A List
4/11/05

ST. LAWRENCE UNIVERSITY COMMENCEMENT ON MAY 15

CANTON – St. Lawrence University's Commencement will be held on Sunday, 
May 15, at 10 a.m. on Creasy Commencement Commons. 
	Honorary degrees will be awarded to three people at the ceremony, and 
each will give a brief address. They are:
	 - The Reverend Joan Brown Campbell, director of religion at the 
Chautauqua Institution. In every job she has held, Campbell has been the 
first woman to carry that responsibility. She was the first woman to be 
executive director of the U.S. office of the World Council of Churches; 
the first ordained woman to be general secretary of the National Council 
of the Churches of Christ in the U.S.; and today, she is the first woman 
director of religion at the historic Chautauqua Institution. Campbell led 
a delegation to present the Catholic edition of the New Revised Standard 
Version of the Bible to Pope John Paul II, and she worked with the Reverend 
Martin Luther King Jr. and brought him to her own congregation. She has led 
peace missions to the Middle East, and is chair of the Global Women's 
Peace Initiative.
	- John R. Cook, founder and president of the Environmental Careers 
Organization in Boston, and a 1970 graduate of St. Lawrence. Cook has been 
concerned about the environment since his college years and almost immediately 
after graduation founded the Environmental Intern Program (E.I.P.) under 
the sponsorship of the Audubon Society. He has remained with the program as 
it has evolved into the Environmental Careers Organization (ECO). Now a 
national organization, ECO places environmentalists in internship positions 
in industry, state agencies and private non-profit groups, and provides 
career information to over 50,000 people each year. Cook also is a charter 
member and on the board of directors of Partners for Livable Places. 
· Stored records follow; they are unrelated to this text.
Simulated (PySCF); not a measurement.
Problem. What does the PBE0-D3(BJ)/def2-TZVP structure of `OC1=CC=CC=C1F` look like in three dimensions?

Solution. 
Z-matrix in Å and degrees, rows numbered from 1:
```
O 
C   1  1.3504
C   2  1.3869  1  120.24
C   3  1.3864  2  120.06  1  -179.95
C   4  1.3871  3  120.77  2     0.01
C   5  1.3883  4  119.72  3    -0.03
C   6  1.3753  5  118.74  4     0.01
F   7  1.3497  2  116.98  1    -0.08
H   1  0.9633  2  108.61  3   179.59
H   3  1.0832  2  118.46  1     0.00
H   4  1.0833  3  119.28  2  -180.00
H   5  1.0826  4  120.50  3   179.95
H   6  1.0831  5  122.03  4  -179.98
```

	- Pulitzer Prize-winning author William Kennedy. Kennedy earned the 
Pulitzer for the novel Ironweed, and six other novels comprise his 
"Albany Cycle": Legs, Billy Phelan's Greatest Game, Quinn's Book, Very Old 
Bones, The Flaming Corsage and Roscoe, which was a finalist for the 
National Book Critics Circle Award and the PEN/Faulkner Award. Kennedy 
founded a writer's institute in 1983 at the University at Albany, State 
University of New York. His creation became the New York State Writers 
Institute, building upon programs in writing and allied arts for 
students of writing and the literary community of New York State. Kennedy 
is a professor in the English department at the University at Albany.  
	The University will also award at Commencement the North Country 
Citation, to John B. Johnson Jr., of Watertown, chairman and chief executive 
officer of the Johnson Newspaper Corporation and editor and co-publisher of 
the Watertown Daily Times. Johnson has been a member of the American Society 
of Newspaper Editors since 1978 and a member of the society's nominating 
committee and Freedom of Information Committee. He has also served on the 
board of directors of the New York State Newspaper Publishers Association, 
and of the New York State Newspapers Foundation. Johnson is a member of the 
board of the Dormitory Authority of New York State, a trustee of Clarkson 
University since 1991 and has served such organizations as the 
Development Authority of the North Country, the YMCA of Jefferson County, 
the Jefferson County Historical Society, the Bugbee Housing Development 
Corporation, Jefferson County United Way, the Central New York Health 
Systems Agency, the New York State Literacy Volunteers and Jefferson 
County Baseball.
	St. Lawrence annually awards the North Country Citation to an individual 
from the region who, through professional and volunteer endeavors, 
has improved the quality of life in the North Country.